Department of Philosophy, University of Houston, TX
Friday 1 March 2019 at 5 pm
Venue: Room 0502.1.229, Arcisstr. 21
Bestelmeyerbau 1st floor (next to Carl von Linde Auditorium).
Cameron Buckner, Department of Philosophy, University of Houston, TX, will present a public lecture on „The Comparative Psychology of Artificial Intelligence”:
This presentation will focus on the way anthropomorphism/anthropocentrism interface in the evaluation of deep learning neural networks, especially with the recent turn to using deep learning as models in cognitive neuroscience. Does their training require too many exemplars to be said to learn the way that humans and animals do? Are their operations forever opaque to human understanding? Can their decisions be justified?

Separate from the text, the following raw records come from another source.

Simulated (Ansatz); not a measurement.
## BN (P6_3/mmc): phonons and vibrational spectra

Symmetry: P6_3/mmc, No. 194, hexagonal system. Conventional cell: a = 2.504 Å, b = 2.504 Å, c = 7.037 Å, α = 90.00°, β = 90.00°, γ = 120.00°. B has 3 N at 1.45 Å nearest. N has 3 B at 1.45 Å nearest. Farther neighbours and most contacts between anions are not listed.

To take one example, researchers have begun using additional layers of machine learning produce verbal comments to “justify” the network’s decision on some particular exemplar. This method uses linear classifiers to correlate verbal reports recorded from human subjects (i.e. while playing a game) with network performance when it reaches a similar outcome in a similar situation. Concerns of anthropomorphism and anthropocentrism should be considered here, however, given that the justifications are generated ad hoc using powerful statistical methods, rather than playing a causal role in the networks’ “decisions”. But are human justifications much better? Much could be learned by reviewing methodological considerations from comparative psychology, which has long grappled withthe difficulty of fairly comparing different classes of mind. Such focus may also cut back against introspective justifications in human psychology, where there is similar evidence that verbal justifications are often ad hoc and do not play a causal role in the decision-making process.
This lecture is part of the interdisciplinary lecture series on contemporary issues in Artificial Intelligence hosted by the Digital Media Lab.
This event will be co-hosted by the Engineering Responsibility Lab at MCTS, and opens its own public lecture series.